Jet-X at MSSL |
Jet-X - Scientific objectives |
The scientific potential of JETX derives from its high spatial and good energy resolution, the advantageous orbit of Spectrum-X-Gamma and its timeliness in relation to later, larger X-ray missions, such as AXAF and XMM.
The low intrinsic noise of the system allows long, photon limited exposures, yielding a sensitivity limit near 3 x 10-15 erg/cm2/s, ten times fainter than the Einstein deep Survey limit, and similar to the ROSAT Deep Survey limit. This sensitivity will remain un-confused (at 40 beams per source) provided JETX achieves an angular resolution of better than 30 arcsec HEW. Also the higher energy response makes JETX a valuable extension to ROSAT, for example in determining temperature structures in clusters of galaxies and detecting the important Fe K-features in active galaxies.
The major scientific goal of JETX is a study of faint X-ray sources, by spectroscopy, imaging and timing. The high resolution optics, low noise detectors and 4-day orbit, combine to emphasise the value of long exposures for JETX.

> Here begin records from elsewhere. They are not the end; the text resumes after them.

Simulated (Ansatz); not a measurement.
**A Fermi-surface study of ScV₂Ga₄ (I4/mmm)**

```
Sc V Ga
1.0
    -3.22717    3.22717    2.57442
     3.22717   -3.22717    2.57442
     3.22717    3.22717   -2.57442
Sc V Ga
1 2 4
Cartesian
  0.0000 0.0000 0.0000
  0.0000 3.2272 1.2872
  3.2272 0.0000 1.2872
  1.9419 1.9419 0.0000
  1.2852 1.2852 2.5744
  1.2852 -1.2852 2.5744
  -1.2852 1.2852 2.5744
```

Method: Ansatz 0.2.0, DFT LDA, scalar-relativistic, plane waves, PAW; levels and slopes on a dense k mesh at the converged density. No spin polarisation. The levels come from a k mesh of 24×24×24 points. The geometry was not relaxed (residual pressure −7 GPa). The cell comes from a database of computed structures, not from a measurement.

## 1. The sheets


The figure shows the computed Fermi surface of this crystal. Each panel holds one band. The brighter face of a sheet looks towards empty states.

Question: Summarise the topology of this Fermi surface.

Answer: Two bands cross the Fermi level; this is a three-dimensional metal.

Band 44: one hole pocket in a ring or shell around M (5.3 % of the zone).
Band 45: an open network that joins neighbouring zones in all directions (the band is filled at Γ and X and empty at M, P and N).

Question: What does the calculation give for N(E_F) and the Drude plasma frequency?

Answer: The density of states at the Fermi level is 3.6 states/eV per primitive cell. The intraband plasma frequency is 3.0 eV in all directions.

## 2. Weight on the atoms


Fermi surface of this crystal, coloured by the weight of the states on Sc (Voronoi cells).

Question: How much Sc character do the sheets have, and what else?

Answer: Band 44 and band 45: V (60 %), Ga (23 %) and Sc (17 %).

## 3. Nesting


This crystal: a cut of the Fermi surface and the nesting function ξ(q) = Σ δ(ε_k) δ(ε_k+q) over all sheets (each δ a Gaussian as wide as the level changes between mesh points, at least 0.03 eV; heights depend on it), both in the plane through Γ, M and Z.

The key scientific objectives of JETX are:
Direct measurement of source counts, to a level corresponding to approx. 0.5 of the X-ray background flux, hence identifying the major constituent(s) of the XRB in the 2-10 keV band (and possibly revealing an entirely new class of faint, strongly evolving sources). See here for an expanded explanation of deep fields.
Broad-band spectroscopy of many X-ray sources detected in the ROSAT survey, yielding information on the possible evolution of the X-ray emission and absorption in AGN, etc.
Imaging and spectroscopy of rich clusters, elliptical galaxies, SNRs, etc. to determine their temperature, density and chemical abundance distributions; hence their mass and evolution.
Time variation and spectroscopy of interacting binary systems, stars etc.